Entering the room after dinner, staff have completed the turndown service. Calming sleep music wafts out from the room’s iPad and the lights are dimmed. A tray with a teapot, and a square of chocolate Baileys fudge lies in wait on my luxurious king size bed.
A little dish of Islington Dream tea, touted as a ‘tried and tested Tasmanian brew [that] encourages the perfect night’s sleep’ sits next to a china teapot. This special touch really makes me feel welcome.
The hotel has free wi-fi, of course, and the room has a flat screen TV with cable channels for guests.
The Conservatory Restaurant is the centrepiece of the hotel. The double-height windows have views of kunanyi/Mt Wellington, manicured gardens and rambling kitchen garden beds. Tomato plants burst out of the middle of manicured low hedges like unruly children. Lavender, strong and green, stands up like sentinels on the borders. The infinity pool glistens in the sun the morning I am there and reflects the bright blue sky.
As well as using food grown on site, the chef, Zac Shearer, creates sensational food from local fare, composting food waste and recycling as much as possible to ensure the sustainability of the property. A continental breakfast showcasing seasonal, organic, Tasmanian food – delicious homemade fig yoghurt, muesli, stewed fruit, cakes, croissants, all in miniature – is available as well as a cooked-to-order breakfast. Homemade cakes and biscuits are laid out for guests all day on a table near the kitchen.
The conservatory is an airy space, but has cosy corners in which to enjoy a meal, especially when the open fireplace is roaring. Dinner is served from Wednesday to Sunday during summer. Meats and seafood from King Island and Cape Grim form the basis of this menu and everything from sourdough to preserves are created in the kitchen.
The Islington is an elegant, picturesque hotel with great food, little luxuries and welcoming staff to enhance your stay.

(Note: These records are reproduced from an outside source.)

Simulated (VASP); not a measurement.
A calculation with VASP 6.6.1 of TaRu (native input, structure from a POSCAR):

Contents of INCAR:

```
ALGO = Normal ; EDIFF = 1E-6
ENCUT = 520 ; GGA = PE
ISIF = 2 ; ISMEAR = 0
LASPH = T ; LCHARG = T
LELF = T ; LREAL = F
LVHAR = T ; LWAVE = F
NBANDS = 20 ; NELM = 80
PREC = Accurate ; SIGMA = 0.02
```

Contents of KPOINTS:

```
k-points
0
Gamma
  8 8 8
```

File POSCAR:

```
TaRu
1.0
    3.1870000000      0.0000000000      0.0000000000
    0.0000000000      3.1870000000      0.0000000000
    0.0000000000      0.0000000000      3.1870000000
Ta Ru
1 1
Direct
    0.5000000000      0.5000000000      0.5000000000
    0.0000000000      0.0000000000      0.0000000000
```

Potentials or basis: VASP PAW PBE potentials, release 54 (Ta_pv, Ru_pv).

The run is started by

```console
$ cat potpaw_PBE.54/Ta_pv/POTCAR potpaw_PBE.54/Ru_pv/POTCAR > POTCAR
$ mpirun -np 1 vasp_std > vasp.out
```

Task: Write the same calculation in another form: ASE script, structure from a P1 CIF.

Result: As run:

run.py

When I arrive, there is a private function underway but the hotel manager on duty comes to meet me in the car park. There is no reception desk, just a large welcoming hallway and parlour rooms off either side. The staff have an excellent ability to make guests feel special and comfortable. I really do feel like I’m visiting people I know, being welcomed warmly into their home and their lives. Excellent service is de rigueur at five-star boutique hotels, but the personal connections with Zac, Elise, Jess and the rest of the team well exceeded my expectations.
This is a property focused on tranquility and rest. As such, children over 15 are welcomed but younger children are not able to be catered for.
If possible, try to spend more than one day here to make good use of all the leisure spaces. If you book three nights, The Islington provides an airport transfer service.
Go soon to enjoy the view of kunanyi/Mt Wellington. Plans are underway to build a cable car across the Organ Pipes and the face of the mountain so it may never be the same again.
Follow the Rivulet Walk for 30 minutes to Salamanca Place, home to the famous Saturday markets and great Hobart cafes, best restaurants to eat and shops. The Mona ferry leaves from the wharf in town. The Islington is on the road up to kunanyi/Mt Wellington, and from here you can branch off on various bushwalks; the Rivulet Walk can also be taken up to the Cascades Female Factory Historic Site (25 minutes).
From $240 per night for an attic room and from $345 per night for a garden room with mountain views. Luxe packages are available for guests staying longer than three nights which include chauffeured transport to and from the airport and a personally tailored itinerary for the duration of your stay.